Comfort, cost, and…casters? Better chairs for your conference
Can we make better conference chairs?
Ask meeting attendees what’s most important about the chairs they sit in at an event and they’ll inevitably say they should be comfortable.
Ask meeting venues what’s most important about the seating they choose and they’ll probably say cost (though stackable and lightweight will be mentioned too).
If you ask meeting designers like me…what would we say?
A head-turning moment
In 2013 I facilitated the world’s oldest peer conference: the four-day edACCESS annual conference that’s been running since 1992. The conference always includes a small tradeshow, and that year Steelcase was there.
Steelcase is an interesting and unusual company. After a hundred years in business, it’s the world’s largest manufacturer of office furniture. Rather than resting on their laurels, the company’s management is continually looking for genuinely useful and innovative ways to improve business environments. As an illustration, take a look at the Steelcase blog, which is written by top management rather than junior PR staff.

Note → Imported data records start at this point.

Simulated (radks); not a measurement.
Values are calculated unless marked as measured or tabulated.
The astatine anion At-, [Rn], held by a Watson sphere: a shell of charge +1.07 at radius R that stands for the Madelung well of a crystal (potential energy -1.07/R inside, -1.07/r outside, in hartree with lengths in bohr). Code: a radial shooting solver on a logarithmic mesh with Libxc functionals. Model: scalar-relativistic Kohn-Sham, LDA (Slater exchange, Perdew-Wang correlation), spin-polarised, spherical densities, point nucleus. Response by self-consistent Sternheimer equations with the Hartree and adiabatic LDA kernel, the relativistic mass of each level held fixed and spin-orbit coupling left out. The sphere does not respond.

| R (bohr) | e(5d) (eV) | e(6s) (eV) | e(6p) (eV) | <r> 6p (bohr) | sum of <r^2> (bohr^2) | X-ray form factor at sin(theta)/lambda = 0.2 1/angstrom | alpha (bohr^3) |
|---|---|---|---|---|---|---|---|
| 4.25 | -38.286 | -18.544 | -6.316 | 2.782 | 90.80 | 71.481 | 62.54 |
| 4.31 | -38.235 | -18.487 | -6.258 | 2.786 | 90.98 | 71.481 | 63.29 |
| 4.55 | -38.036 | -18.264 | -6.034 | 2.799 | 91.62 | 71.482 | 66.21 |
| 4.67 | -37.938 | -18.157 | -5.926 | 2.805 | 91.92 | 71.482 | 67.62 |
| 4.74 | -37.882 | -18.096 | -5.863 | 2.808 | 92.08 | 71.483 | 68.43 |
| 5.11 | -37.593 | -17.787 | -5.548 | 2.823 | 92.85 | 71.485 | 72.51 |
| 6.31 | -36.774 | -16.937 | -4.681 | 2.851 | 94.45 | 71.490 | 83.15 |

Steelcase wanted to show several lines of products designed for educational environments at edACCESS 2013. That’s where I discovered their Node chair, designed by IDEO and pictured above. I first noticed and liked the tripod storage platform under the chair—a great place to store bags and backpacks off the floor. But then I saw the chair had casters. And when I sat in it, I found out that the seat swiveled. “So what?” you may ask. Read on!
Moveable chairs
Adjustable office chairs were invented in the 1850s and became common in offices during the 1940s. While office workers have long enjoyed the benefits of these chairs, they are rarely seen in conference settings. A quick web search for meeting chairs turns up hundreds of images of rigid plastic stackable chairs that attendees have uncomfortably endured for years.
Why are chairs like the Node important? Because effective meetings require, encourage, and support participation. Participative formats require attendees to:
- Follow activities occurring around the room; and
- Move between alternative seating formats.
When you’re sitting in a traditional conference chair, you face the front of the room and can only look elsewhere by turning your head and body as much as your chair allows. Looking anywhere but straight ahead becomes uncomfortable after a few minutes (see Paul Radde’s Seating Matters: State of the Art Seating Arrangements for more information on this). A swiveling chair like the Node makes such shifts of attention easy.
Swiveling makes conference chairs better.
A chair with casters allows participants to quickly move between seating sets. For example, a session might start with a ten-minute presentation, with chairs facing the presenter, and then require small group discussions. Attendees can scoot their chairs into the right formation; no standing or lifting is required. The Node makes this safe by having a tripod construction with a wide base of support, unlike standard office chairs that can tip fairly easily if moved too quickly.
Room to move
“You gotta give me
‘Cause I can’t give the best
Unless I got room to move”
—John Mayall
While the Node chair gives participants “room to move,” it’s not perfect from a venue’s standpoint. There’s no way to stack Nodes, and their unit cost of $600+ will make most venues’ financial managers blanch. But this kind of seating is what we need if we’re going to transition at our events from the outdated lecture formats of the past to the interactive, engaging, connection-making, community-building conferences of the future, and I salute Steelcase for having the vision and the commitment to improve seating options for the education and meetings markets.
[Disclosure: I contributed research, together with Steelcase, to a 2011 White Paper published by the National Conference Center: The Future of The Meetings Industry: Why Certain Conference Innovators Are Winning. I did not receive any remuneration for this work and have no other connection with Steelcase.]